Event correlations
Event Correlation Logic
With normal fault management tools, you can get many different events for one kind of fault. Applications such as Nagios do attempt to address this with parent-child relationships. Applications such as Zenoss also attempt to address this as well in their own way. However, the flat solution of Nagios, or opaque one that Zenoss use seem to not go far enough or are not flexible enough to really deal with events well when this happens. You can really get into the weeds when going this route, and I feel an implied relationship is likely a better solution when working on a correlation engine.
How can we go about this? My thought is still being fleshed out on the blood-and-guts details, but I feel a solution would look something like the following at a host / application group level
- Application Group A
- load-balancer > frontend > backend > database
- An application failure in the database for example would generate a lesser alarm in the backend showing that it is impacted, all the way up the chain to the load-balancer stating they COULD be impacted ( yes, a db down would likely affect all, but never assume anything until it is proven)
- An application failure in the backend would generate lesser alarms both at the frontend and database stating they COULD be impacted
- load-balancer > frontend > backend > database
In affect, this would be a parent-child relationship, but one that is more easily visualized for the technician. Additionally application and host or pod events should be as isolated from each other as possible. Managers dont care that a drive is at 90% full. The technicians and team members do, but in general managers not as much since we are not at an impacting event yet. This would additionally help in isolation of the source of the problem. If you have a drive full, and your application dies, well there is usually a good reason the application died. :) Being able to point at an unaddressed alarm for a full drive that has been firing for 3 days before a database crash is much easier when low level problems do not get rolled up into application problems. They are addressed differently and while one can cause events in the other, they really are discrete "things". Applications should fail much more than OS or host level events.
Following this thought process, it should be reasonable to assign an integer value like a key => value array for a given application at the host level. Something stating database[0] relations[frontend[0]=>[2], load-balnacer[0]=>3, backend[0]=>1 may be a reasonable option. Testing and adjustment would be necessary, but it appears that this would be a reasonable path forward. The further away from an application having trouble a host is implies that will have at LEAST a degrade of service. So setting a six-degrees-of-Kevin-Bacon type of family would reflect this. It is possible at this point to put in additional logic for these kinds of correlations, however they will quickly become complex, and likely less value overall as they get past a certain overall complexity.
How to define the relationships
- Define a "group" such as Application A
- Define hosts associated with Application A
- Define generic relationships between the hosts.
- This could be defined as a template, so pods, or ec2 instances can be added or altered in a reproducible fashion
- You can have many applications related to the same host
- KVM, Application A, Reporting Servers, etc.

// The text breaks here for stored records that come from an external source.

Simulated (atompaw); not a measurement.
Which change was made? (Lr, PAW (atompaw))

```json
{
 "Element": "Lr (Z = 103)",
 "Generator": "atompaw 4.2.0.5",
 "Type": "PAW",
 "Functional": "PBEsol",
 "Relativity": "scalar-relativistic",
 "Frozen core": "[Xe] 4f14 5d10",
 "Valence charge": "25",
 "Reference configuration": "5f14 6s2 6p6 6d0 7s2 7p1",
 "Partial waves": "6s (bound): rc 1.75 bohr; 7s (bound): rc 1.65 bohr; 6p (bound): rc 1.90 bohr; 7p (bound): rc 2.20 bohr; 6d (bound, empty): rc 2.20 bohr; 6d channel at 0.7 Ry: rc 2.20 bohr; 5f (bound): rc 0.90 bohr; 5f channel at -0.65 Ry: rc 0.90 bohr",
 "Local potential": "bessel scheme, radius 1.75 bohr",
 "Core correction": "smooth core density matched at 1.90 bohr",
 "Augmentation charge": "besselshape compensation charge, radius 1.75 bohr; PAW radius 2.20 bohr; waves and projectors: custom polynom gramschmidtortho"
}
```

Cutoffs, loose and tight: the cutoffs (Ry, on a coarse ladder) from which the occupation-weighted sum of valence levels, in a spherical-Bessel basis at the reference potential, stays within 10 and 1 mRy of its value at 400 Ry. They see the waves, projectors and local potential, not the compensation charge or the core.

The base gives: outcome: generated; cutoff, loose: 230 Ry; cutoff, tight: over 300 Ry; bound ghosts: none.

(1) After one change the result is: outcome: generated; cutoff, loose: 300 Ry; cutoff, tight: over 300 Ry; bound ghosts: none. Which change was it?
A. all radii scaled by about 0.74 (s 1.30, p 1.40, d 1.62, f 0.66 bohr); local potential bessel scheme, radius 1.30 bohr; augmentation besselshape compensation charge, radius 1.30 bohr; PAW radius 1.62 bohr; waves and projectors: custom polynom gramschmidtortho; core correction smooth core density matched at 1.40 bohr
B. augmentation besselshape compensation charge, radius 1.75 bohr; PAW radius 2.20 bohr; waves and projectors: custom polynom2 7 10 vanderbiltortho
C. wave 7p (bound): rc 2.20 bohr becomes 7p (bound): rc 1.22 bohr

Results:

- This would allow discrete movement of hosts under these umbrellas without changing the relationships
Event Definitions
- Define all events by default as OS level events
- explicitly state with a flag service checks or events that are NOT OS level
Correlation Engine Actions
- Define a hierarchy based on events seen at the application level based on event, and the defined relationships for the application
- Do NOT alter an active events screen, but have a secondary specific to correlation
- Having two different views of the same issue can assist in isolation of the root of the problem
- Correlation Engine can support OS events by treating things like KVM, VMWare as an application, since they really are
Thoughts and Spitball
- If there is correlation done generate a SINGLE event in the main event warning users? Reasonable? They should be watching both UI's especially if they were in an over-under UI.
- Allow easier filtering of correlated events to get sane results.
- Can age-out affect correlations independently? Should it?
- Correlation should be able to have a report generated for an Ops team to review and adjust correlations easily.
- Templates really seem to be the way to go here. Either database template, or flat-files. While I have a bias to flat-files database logic would likely be more "professional", however Ops people are generally not DBA's or developers. We learn code in self defense because of developers! :)
- Templates must be maintained easily and with as little code as possible. If something is a PITA, it will not get done. There is always more work that someone will say is a higher priority.